Mr. Cullman enthusiastically capitalized on this exodus with smaller and milder cigars, including Tijuana Smalls, introduced in 1970. Designed to feel more like cigarettes in the hand and mouth, they were specifically aimed at a young market.

Under Mr. Cullman’s stewardship, General Cigar also diversified its holdings to include the Bachman line of snack foods, Ex-Lax, packaging companies and real estate. The company’s name was changed to Culbro in 1976.

Mr. Cullman stepped down as Culbro’s president in 1981, but remained chief executive for another decade and a half and chairman until the company’s sale in 2005.

In 1996 Culbro opened Club Macanudo, an upscale cigar club and restaurant on the Upper East Side of Manhattan.

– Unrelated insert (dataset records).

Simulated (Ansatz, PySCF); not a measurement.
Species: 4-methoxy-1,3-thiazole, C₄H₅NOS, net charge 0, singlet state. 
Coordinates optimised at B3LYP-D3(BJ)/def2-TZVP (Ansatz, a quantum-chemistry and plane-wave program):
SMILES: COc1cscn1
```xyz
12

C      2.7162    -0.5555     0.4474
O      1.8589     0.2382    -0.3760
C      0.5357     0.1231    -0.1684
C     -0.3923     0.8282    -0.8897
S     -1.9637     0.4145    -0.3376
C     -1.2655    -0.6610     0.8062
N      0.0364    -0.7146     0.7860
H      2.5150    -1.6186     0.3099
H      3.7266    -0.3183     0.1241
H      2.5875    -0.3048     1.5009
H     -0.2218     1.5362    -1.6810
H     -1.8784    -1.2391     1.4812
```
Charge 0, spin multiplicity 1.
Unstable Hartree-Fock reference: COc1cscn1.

Mr. Cullman, who also had homes in Manhattan; Jamaica, West Indies; and New Brunswick, Canada, is survived by his wife of 73 years, the former Louise Bloomingdale, of the department-store family; his son Edgar Jr., who was later president of General Cigar; two daughters, Lucy Danziger and Susan Cullman; a brother, the financier Lewis B. Cullman, who is often described as the father of the leveraged buyout; six grandchildren and three step-grandchildren; and six great-grandchildren.

Mr. Cullman, who enjoyed good cigars in general and, his son said, Macanudos in particular, came to cigar smoking rather late, all things considered.

“My grandfather bribed me that if I didn’t smoke or drink by 21, he would buy me a car,” Edgar Cullman told Cigar Aficionado magazine in 1994. “He died when I was 20. I never got the car.”